I guess the drug war has a few negative consequences….

When you insist on criminalizing behavior that ought to be treated as the public health issue it is, you shouldn’t be surprised when those sanctions do horrendous collateral damage.

Alcohol prohibition didn’t work; neither does drug prohibition. There are better ways to address the problem.

But we never seem to learn.

 

 

File Under “Duh”

Andrew Sullivan recently reported on some interesting research into the consequences of state-level marijuana legalization.

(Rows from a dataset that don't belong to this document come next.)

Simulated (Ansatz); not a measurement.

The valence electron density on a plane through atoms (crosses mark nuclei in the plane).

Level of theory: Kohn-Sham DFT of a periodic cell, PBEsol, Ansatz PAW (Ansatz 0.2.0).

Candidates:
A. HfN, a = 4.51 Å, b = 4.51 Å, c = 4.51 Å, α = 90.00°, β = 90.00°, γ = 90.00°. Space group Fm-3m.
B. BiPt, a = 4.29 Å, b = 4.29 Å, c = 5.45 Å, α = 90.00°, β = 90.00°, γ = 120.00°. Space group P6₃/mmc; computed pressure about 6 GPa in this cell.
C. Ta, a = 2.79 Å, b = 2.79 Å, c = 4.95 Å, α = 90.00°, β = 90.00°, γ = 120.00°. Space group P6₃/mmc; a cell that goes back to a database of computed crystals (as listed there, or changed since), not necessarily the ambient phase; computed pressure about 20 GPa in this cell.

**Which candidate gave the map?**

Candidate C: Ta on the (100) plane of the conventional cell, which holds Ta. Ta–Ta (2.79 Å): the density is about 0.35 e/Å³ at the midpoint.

A 2012 research paper by the Mexican Competitiveness Institute in Mexico called ‘If Our Neighbours Legalise’, said that the legalisation of marijuana in Colorado, Washington and California would depress cartel profits by as much as 30 per cent. A 2010 Rand Corp study of what would happen if just California legalised suggests a more modest fall-out. Using consumption in the US as the most useful measure, its authors posit that marijuana accounts for perhaps 25 per cent of the cartels’ revenues. The cartels would survive losing that, but still. “That’s enough to hurt, enough to cause massive unemployment in the illicit drugs sector,” says [fellow at the Mexico Institute at the Wilson Center David] Shirk. Less money for cartels means weaker cartels and less capacity to corrupt the judiciary and the police in Mexico with crumpled bills in brown envelopes. Crimes like extortion and kidnappings are also more easily tackled. …

Mr Shirk puts it this way. If you ask enforcement folk how large a dent their interdiction efforts – seizures, arrests, helicopter raids and so on – actually have on cartel earnings, they will say between 5 and 10 per cent. But just a few states embracing legal cannabis may end up robbing them of two to five times that amount.

In other words, when you reduce demand for an illegal product–in this case, by offering a legal alternative–you reduce illegal behavior associated with the marketing of that product.

Since cannabis is less harmful than alcohol or tobacco, regulating its sale and taxing it–rather than criminalizing its use– would appear to be a win-win.